What's new in Bookshift: covers, series, and dialogue tools
I have been shipping a lot of practical Bookshift improvements recently, mostly in the places where authors tend to lose time: formatting odd manuscripts, keeping translated series consistent, creating covers that actually understand the book, and turning a finished translation into something you can publish and promote.
This is a quick tour of what has changed, what is already useful, and what is still in beta.
Dialogue format conversion for French, German, and Italian
Bookshift now has a same-language Dialogue Format Converter. It is built for manuscripts where the words are already in the right language, but the dialogue punctuation convention needs changing.
The big one: you can now convert French dialogue from guillemets into em-dash dialogue.
« Bonjour », dit-elle.
can become:
— Bonjour, dit-elle.
This is not a search-and-replace job. Real books have dialogue tags, quotations inside narration, remembered speech, signs, letters, and nested quotations. The converter is designed to inspect the manuscript and convert the dialogue convention without casually flattening all those cases into the same thing.
German and Italian dialogue styles can be switched with the same tool as well. So if you need German guillemets versus low-high quotation marks, or Italian guillemets versus em-dash dialogue, there is now a dedicated workflow for that.

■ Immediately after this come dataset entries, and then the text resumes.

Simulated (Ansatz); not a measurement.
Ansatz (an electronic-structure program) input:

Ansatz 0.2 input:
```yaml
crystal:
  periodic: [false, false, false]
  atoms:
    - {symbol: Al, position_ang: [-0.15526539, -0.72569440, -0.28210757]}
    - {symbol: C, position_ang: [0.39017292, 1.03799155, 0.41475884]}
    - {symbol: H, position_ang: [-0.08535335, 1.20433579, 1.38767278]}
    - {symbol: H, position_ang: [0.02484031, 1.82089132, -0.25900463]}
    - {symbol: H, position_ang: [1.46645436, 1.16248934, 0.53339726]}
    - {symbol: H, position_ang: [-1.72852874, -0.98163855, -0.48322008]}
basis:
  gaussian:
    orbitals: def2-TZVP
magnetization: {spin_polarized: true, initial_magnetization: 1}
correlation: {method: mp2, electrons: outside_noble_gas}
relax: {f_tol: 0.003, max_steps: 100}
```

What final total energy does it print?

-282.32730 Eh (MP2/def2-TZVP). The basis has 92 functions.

French em-dash dialogue is now the recommended default
I have also made further under-the-hood improvements to French em-dash dialogue formatting. There are better checks around the conversion path, and the default French dialogue option in the translation flow is now the modern em-dash style, with a recommended label.
French guillemets are still supported. The aim is not to force one house style on everyone, but to make the most useful default obvious while keeping the classic option available when that is what your book or publisher needs.
Book-aware cover generation
Cover generation has become much more aware of the actual book.
You can now start a cover from:
- an existing Bookshift book,
- a newly uploaded manuscript,
- or manually entered details.
When you use an existing Bookshift book, the cover workflow can use the title, subtitle, author, translated edition details, series text, and stored book context that Bookshift already has. When you upload a manuscript directly, the cover generator can use that file for context rather than relying only on a short prompt.

This also means the form prefill is better. If Bookshift already knows the title, subtitle, author, series name, or translated edition details, it should do more of the boring typing for you.
Series support for more consistent translations
Series support was added a couple of weeks ago, and it is a big deal for anyone translating book two, book three, or a long-running world.
Bookshift can now understand that a book belongs to a series. That means a later translation can carry context from earlier books: recurring character names, place names, invented terms, relationship labels, tone, and other continuity details that should not drift from one volume to the next.
If you translate book two after book one, Bookshift has a much better chance of keeping the series language consistent.
Hardback wrap PDF generator beta
The print cover generator now includes beta support for hardback wrap PDFs, including KDP hardcover case laminate options.
This still needs more testing before I call it fully reliable, but it is ready enough to try. If you want to experiment with a hardback wrap, have a go and let me know where it behaves well and where it needs more work.

International KDP category recommendations
I have cataloged the KDP categories across the different international stores. Now, when you translate a book, the resource pack can include recommended categories for that specific store.
That matters because categories are not just translated labels. Different stores organize books differently, and a category that makes sense in one marketplace may not map neatly to another.
A multilingual category browser and search tool is coming soon. The current version is already useful because the recommendations are generated as part of the translation resource pack, right when you are preparing the listing.
Marketing packs are getting more useful
Marketing packs are still a work in progress, but they have improved a lot recently.
They can now help with things like:
- Facebook group post ideas,
- short posts for Bluesky and X,
- book group discussion questions,
- alternative blurb ideas,
- pull quotes,
- and other launch or relaunch material.
They are useful for original-language books if you want more marketing angles, and especially useful for translations. For translated books, pull quotes are taken directly from the translated manuscript. They are not re-translated versions of an English quote, which makes them much more natural to use in the target language.
More reliable translation submission and bulk workflows
There has also been a lot of cleanup work around the translation flow itself.
Document handling is more robust now, especially for books with... unconventional... formatting choices. Bulk translations are smoother and safer. Language and style options are clearer, and Bookshift does more checking before submission so problems are caught earlier.
The upload and submit flow for book translations should also feel more reliable overall. This kind of work is not always flashy, but it is the difference between "the tool works on clean demo files" and "the tool behaves sensibly with real manuscripts from real authors."
What to try first
If you have a French manuscript and need to switch dialogue conventions, try the Dialogue Format Converter.
If you are creating a new edition cover, try starting from an existing Bookshift book or uploading the manuscript for context instead of filling everything manually.
If you write a series, start grouping the books now so future translations can benefit from the shared context.
And if you are close to publishing a translated edition, open the resource pack and marketing pack. The category recommendations, translated pull quotes, and fresh promotional angles should save you a decent amount of setup time.
More improvements are coming, especially around category browsing and hardback wraps. For now, these updates should make Bookshift better at the part that matters most: getting from "I have a book" to "I can publish this edition with confidence."